Companies Must Act by Year-End for Section 409A Transitional Relief


Section 409A of the U.S. Internal Revenue Code imposes specific requirements on the timing of deferral elections and the designation of the time and form of payment of amounts under non-qualified deferred compensation plans. That section also imposes severe tax penalties on the employee if the requirements are not satisfied. On November 30, 2010, the Internal Revenue Service (IRS) issued Notice 2010-80, which modified its Section 409A corrections program. The Notice included transitional relief through December 31, 2012, to correct certain failures involving payments conditioned upon the execution of a release agreement. If a payment under a deferred compensation arrangement is conditioned upon the execution of a release, the IRS believes that the employee may manipulate the taxable year in which payment is made in violation of Section 409A.

Non-conforming release provisions of deferred compensation arrangements can be corrected by either

  • providing for payment on a fixed date (such as the 60th or 90th day following separation from service); or

  • providing that a payment that could be made during a specified period (not to exceed 90 days) that begins in one taxable year and ends in a second taxable year will be made in the second taxable year.

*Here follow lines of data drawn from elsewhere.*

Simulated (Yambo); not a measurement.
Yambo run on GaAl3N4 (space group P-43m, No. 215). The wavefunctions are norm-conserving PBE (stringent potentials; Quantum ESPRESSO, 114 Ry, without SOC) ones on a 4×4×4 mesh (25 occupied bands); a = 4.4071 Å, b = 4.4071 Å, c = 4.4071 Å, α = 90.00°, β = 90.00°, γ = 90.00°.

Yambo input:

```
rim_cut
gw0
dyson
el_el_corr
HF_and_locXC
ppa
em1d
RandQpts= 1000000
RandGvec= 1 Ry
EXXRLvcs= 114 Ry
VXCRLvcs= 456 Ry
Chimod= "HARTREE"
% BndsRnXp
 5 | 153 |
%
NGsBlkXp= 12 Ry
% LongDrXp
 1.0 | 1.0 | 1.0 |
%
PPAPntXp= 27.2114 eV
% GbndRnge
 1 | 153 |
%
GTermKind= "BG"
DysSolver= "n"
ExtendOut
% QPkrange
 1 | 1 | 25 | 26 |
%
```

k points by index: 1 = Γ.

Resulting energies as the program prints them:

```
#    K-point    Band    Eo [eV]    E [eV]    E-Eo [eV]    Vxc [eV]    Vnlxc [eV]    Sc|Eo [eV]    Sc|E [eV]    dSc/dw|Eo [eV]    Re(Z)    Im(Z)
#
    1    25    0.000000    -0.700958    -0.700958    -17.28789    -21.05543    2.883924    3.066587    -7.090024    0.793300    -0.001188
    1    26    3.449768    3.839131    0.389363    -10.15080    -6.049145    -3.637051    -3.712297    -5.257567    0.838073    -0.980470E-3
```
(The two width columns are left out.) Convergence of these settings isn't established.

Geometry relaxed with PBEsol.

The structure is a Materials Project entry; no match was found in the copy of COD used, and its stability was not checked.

These corrections are designed to ensure that the delivery of the release does not affect the timing of payment. Arrangements that are exempt from Section 409A, such as short-term deferrals or exempt separation pay, are not required to be amended.

Required Action

The December 31, 2012, deadline is fast approaching. U.S. companies and Canadian companies with employees who are U.S. citizens or residents should review non-qualified deferred compensation arrangements under which payments are conditioned upon the execution of a release agreement to identify and amend any non-compliant provisions.